The Department of Internal Affairs

Te Tari Taiwhenua | Department of Internal Affairs

Building a safe, prosperous and respected nation



 

Cell phone evidence a first


25 July 2014

Evidence gathered solely from a cell phone has been used for the first time to convict a Hastings man for possessing child sexual abuse pictures.

The 29-year-old orchard worker pleaded guilty to three charges of possession and one of making a copy of an objectionable publication. He was sentenced to 17 months in jail by Judge Bridget Mackintosh at the Napier District Court today (Friday).

Internal Affairs was tipped off by a web sites administrator that in July 2012 the man had placed an advertisement on a dating website seeking young girls for sexual contact. The ad contained two images of young underage girls, partially naked in sexualised poses.

Community Safety Manager, Steve O’Brien said the man’s erratic employment and regularly switching of accommodation made him difficult to contact but inspectors eventually found him living in a caravan in an orchard on the Meeanee-Awatoto Road, Hawke’s Bay. His mobile phone contained 154 pictures of underage children, some of them objectionable images of girls in explicit sexual acts and poses.

Mr O’Brien said phone records were particularly useful in this case.

“It helps us enormously when telephone companies help us track online offenders,” he said. “Holding these people to account is a team effort often involving local or international agencies. And we have the expertise to gather the evidence, despite best efforts to conceal offending, and bring offenders before the court.”

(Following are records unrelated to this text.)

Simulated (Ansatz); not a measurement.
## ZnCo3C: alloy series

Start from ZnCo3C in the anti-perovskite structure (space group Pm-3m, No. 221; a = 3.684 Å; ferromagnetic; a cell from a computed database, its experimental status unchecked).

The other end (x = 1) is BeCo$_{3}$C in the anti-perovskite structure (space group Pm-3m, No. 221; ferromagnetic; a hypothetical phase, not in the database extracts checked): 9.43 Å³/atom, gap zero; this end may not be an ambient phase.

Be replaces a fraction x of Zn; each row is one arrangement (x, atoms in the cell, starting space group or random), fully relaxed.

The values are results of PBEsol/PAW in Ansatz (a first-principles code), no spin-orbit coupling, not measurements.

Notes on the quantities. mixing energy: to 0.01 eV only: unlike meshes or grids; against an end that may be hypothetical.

The offender will face special conditions for six months on release from prison which include a ban on any consumption of alcohol or drugs and restrictions on his access to the internet.

Notes:

We strongly encourage the use of the phrase “online child sex abuse” and not “child or kiddie pornography,” because the word pornography:

  • downplays child sexual abuse. Most of the public is unaware of the seriousness of this type of offending which includes images of oral, vaginal and anal sex, sometimes bondage, bestiality and sexual torture.
  • indicates legitimacy and compliance on victim’s part, suggesting legality on abuser’s part. These are criminal acts and each act is a crime scene.
  • conjures up images of children posing in ‘provocative’ positions, rather than capturing horrific abuse and suffering. Victims suffer physical and emotional abuse with the impact often staying with them for life.